Have any of you seen the story this week of the astronaut who allegedly donned a trench coat and a wig, packed a buck knife, BB gun, and steel mallet and drove 1000 miles, from Houston to Orlando, to confront an engineer who she suspected was seeing another astronaut, a pilot, in whom she was romantically interested? She intended, she claims, according to news sources and police affidavits, to merely talk to the woman about her relationship with the man. But then she pepper sprayed the other woman, allegedly; that, it seems to me, would not be conducive to civilized conversation.
And they say fiction is farfetched?
I was blown away by the story and would have thought it a prank if I’d seen it on April 1st. (There are elements of the tale - for example, the adult diapers she wore on the drive - that are passing strange.)
But it does raise the question, to me, how far out is too far out? How much behavior could a writer justify in the name of love?
I think everyone would agree that if reports are correct, this woman went waaaaay too far in her effort to establish just what her rival’s relationship was with the man, and it all seems so sad to me, this intelligent, well-educated, and clearly driven woman who now has had her fabulous career derailed by love… or rather, obsession. Because, as a writer, I think I’d have a hard time making the heroine anything but dangerously obsessed if she went to confront a rival with a BB Gun (apparently not loaded, according to her lawyer) which she intended to use to ‘scare’ the woman into talking to her.
It’s interesting to me though, to try to imagine some circumstance in which the heroine is not dangerously close to the edge of emotional breakdown, but has a rational reason for her behavior. What has this fellow told her about the other woman? Has he maybe been telling her fibs, perhaps saying that the other woman is pursuing him relentlessly? That’s not even really speculation, but my own mind beginning to play with the scenario. For those of you who don’t write, this is the kind of news story that is likely to set off the ‘what if’ trail in a writer’s mind.

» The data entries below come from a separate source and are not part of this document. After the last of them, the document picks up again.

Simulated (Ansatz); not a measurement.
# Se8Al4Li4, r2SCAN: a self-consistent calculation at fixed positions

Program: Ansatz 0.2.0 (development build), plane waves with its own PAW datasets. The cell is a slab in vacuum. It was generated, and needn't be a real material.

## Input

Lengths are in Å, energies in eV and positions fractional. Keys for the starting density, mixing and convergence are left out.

What’s weird is, I will never write a story about a woman doing what this one supposedly did, but the ideas that come from my internal speculation will show up in some other way, erupting to the surface in unexpected places, like springwater burbling out of the ground. I may not even be aware of how they are connected.
But the lingering question that remains with me is, how far is too far in fiction? Can you ever imagine a heroine (not a secondary character; they have lots more latitude) in a romance novel behaving this way and yet ending up with her happily-ever-after ending? How far would this strain the willing ‘suspension of disbelief’ necessary to most romances and mysteries?





















Uh, she’d be perfect for the VILLAIN, but the heroine? No, I don’t think I’d use someone that messed up. Unless it was a dark comedy, then it might work.
Yasmine
Comment by Yasmine — February 10, 2007 @ 7:50 pm
Donna,
Interesting subject! The astro-nut was definitely a man bites dog story. We just don’t expect accomplished, intelligent women to lose their mind over a crush. Yet crimes of passion are high on any detective’s list of motives.
As a mystery writer, I find this case fascinating. I’ll be following this story (along with the rest of the country, right?) through the trial and sentencing. Of course, everyone wants to know what made her crack. I for one want to know what the crush himself was like. Was there anything in how he treated her that drove her just a little bit crazier? What about her estranged husband? And her own past? Certainly a crack up like that didn’t happen in one day.
All of it provides interesting speculation into character creation.